While a U.S. Air Force official said last week that he was uncertain whether the service’s Skyborg Vanguard research and development program for teaming low-cost attritable aircraft and manned aircraft would be ready to transition to an acquisition program of record in fiscal 2023, Kratos [KTOS] said on Aug. 17 that it will be ready to meet that timeline.

The Air Force has used the design of the Kratos XQ-58 Valkyrie as an example of what Skyborg drones may look like.

“Kratos remains committed to supporting our partner’s, the United States Air Force, objective of transitioning Skyborg to a program of record in 2023 with the XQ-58 Valkyrie,” Kratos CEO Eric DeMarco said in an Aug. 17 statement. “Primary stated requirements for Skyborg program drones include runway independence, affordability, and that the actual to be fielded aircraft exists today, are not surrogates and will execute flights under the program this year, not at some future date. Kratos is currently satisfying the complete requirement set.”

Last week, Air Force Brig. Gen. Dale White, the program executive officer for fighters and advanced aircraft, said that the Air Force plans to continue Skyborg experimentation to determine its possible fit in the service’s force mix (Defense Daily, Aug. 13).

“I’m not going to say that’s not achievable,” White said of the fiscal 2023 timeline for making Skyborg a program of record, “but it has to be balanced with all the other requirements we have across the portfolio to able to do that, and I think there is some amount of work we want to do with respect to the platform and the autonomy piece before we make that transition.”

In 2019, the Air Force designated Skyborg as one of three service Vanguard programs to accelerate the fielding of advanced technologies, and former Air Force acquisition chief Will Roper aimed to make Skyborg a program of record in fiscal 2023.

The Air Force said that it had  conducted a two hour and thirty minute flight test on June 24 of the Skyborg autonomy core system (ACS) aboard a General Atomics MQ-20 Avenger tactical drone during the Orange Flag 21-2 exercise at Edwards AFB, Calif. (Defense Daily, July 1).

ACS is to be the collaboration and autonomy-enabling “brain” of Skyborg.

The first ACS flight test took place on Apr. 29 aboard a Kratos UTAP-22 Mako drone at Tyndall AFB, Fla., and lasted two hours and 10 minutes (Defense Daily, May 5).

Steve Fendley, the president of Kratos’ unmanned systems division, said on Aug. 17 that Kratos has developed more than 10 affordable drone types able to meet Skyborg’s requirement for autonomous, low-cost platforms that can generate massed combat power with minimal logistics footprints.

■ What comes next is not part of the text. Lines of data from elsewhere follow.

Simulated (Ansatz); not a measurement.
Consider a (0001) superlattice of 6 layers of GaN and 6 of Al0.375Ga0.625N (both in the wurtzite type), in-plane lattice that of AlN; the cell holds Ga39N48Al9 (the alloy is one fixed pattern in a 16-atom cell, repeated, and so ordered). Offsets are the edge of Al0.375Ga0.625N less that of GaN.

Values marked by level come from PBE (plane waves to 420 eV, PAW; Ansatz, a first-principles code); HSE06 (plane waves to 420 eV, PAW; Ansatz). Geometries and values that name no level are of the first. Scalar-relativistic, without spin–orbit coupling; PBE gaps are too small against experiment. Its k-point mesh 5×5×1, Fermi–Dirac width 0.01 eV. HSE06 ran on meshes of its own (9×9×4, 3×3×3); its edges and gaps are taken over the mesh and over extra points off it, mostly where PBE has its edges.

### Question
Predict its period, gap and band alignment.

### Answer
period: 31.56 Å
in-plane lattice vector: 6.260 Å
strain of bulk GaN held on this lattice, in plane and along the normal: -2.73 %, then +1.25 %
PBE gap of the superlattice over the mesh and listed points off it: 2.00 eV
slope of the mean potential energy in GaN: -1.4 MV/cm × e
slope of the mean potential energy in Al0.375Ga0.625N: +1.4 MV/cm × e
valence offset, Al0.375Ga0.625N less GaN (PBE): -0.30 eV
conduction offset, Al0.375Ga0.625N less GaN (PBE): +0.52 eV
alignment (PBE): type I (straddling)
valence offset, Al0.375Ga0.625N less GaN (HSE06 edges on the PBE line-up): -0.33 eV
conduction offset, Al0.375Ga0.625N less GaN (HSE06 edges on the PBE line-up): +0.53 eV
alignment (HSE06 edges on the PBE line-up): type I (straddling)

The 12 initial Valkyrie drones “are coming off the [production] line this year and next,” he said. “Our unique position as a mid-tier system provider enables us to take these more commercial (versus conventional defense primes) approaches which benefit the DoD and demonstrate the speed that is achievable through leveraging the Silicon Valley approach to technology and system development.”

Last December, the Air Force awarded more than $76 million to Kratos, Boeing [BA], and General Atomics to build prototypes for the service’s Skyborg Vanguard program and fly them in teaming with manned aircraft (Defense Daily, Dec. 7, 2020).